Preventing boat fires

How to prevent a fire aboard your boat

Navigation Rules

Fire on a boat is a serious matter. On shore you can run away and call for help. On a boat, you have nowhere to go except into the water, and help may be far away.

You can prevent many fires by quickly finding and correcting conditions that could cause a fire.

Inspect your boat’s bilge frequently. Keep it free of grease, oil and debris. Check your fuel system for leaks.

Regularly inspect electrical wiring. Repair bare wires or loose electrical connections to prevent a spark from igniting fuel vapors.

Use only marine-rated parts for repairs.

Store dinghy fuel and propane topside where they have plenty of ventilation.

Ensure charcoal is completely cold before securing the grill. Use caution because the embers may remain a fire hazard long after use.

Close all hatches before fueling; ground your fuel line nozzle against the fill pipe to eliminate static sparks.

Ventilate your engine compartment after every fueling until you are sure there are no dangerous vapors. Use your nose to sniff for vapors.

If your boat is equipped with a bilge blower, run it for at least 4 minutes until the bilge is clear of fumes. Sniff the blower exhaust.

Starting the engine when gasoline vapors are present in the bilge causes most fires. This type of fire starts with an explosion and spreads rapidly.

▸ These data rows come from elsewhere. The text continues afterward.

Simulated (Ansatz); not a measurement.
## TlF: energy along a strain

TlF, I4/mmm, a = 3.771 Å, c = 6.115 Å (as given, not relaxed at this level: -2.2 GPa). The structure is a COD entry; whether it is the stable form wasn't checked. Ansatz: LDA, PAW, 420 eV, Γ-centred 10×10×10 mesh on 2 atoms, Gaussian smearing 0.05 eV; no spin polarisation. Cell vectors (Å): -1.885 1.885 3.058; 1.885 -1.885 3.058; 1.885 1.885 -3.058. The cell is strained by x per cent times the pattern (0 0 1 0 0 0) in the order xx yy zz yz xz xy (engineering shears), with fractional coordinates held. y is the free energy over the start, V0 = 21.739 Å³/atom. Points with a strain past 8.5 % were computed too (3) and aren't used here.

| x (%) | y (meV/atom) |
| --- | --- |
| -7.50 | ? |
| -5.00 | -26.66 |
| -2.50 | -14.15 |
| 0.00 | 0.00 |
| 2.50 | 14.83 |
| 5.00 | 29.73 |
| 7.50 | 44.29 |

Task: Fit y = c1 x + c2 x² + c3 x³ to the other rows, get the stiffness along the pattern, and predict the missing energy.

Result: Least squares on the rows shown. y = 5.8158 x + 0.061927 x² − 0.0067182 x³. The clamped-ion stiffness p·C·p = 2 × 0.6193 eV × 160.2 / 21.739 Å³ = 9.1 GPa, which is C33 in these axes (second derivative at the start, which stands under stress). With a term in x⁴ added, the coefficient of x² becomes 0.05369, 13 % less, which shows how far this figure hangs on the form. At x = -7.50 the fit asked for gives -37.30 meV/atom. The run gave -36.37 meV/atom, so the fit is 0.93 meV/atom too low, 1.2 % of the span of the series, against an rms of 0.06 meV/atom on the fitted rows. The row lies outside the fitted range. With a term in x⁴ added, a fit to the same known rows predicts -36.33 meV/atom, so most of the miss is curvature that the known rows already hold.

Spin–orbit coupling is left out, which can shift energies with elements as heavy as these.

Diesel fuel burns as fast as gasoline when ignited. The only difference is that the temperature at which the diesel fumes ignite is higher.

Keep more than the required numbers and size of approved fire extinguishers readily accessible. Mount them properly where you can get at them quickly and easily. Have them checked annually to ensure they are fully charged and in working order.

Plan ahead. Know what you will do to combat fire in any section of your boat.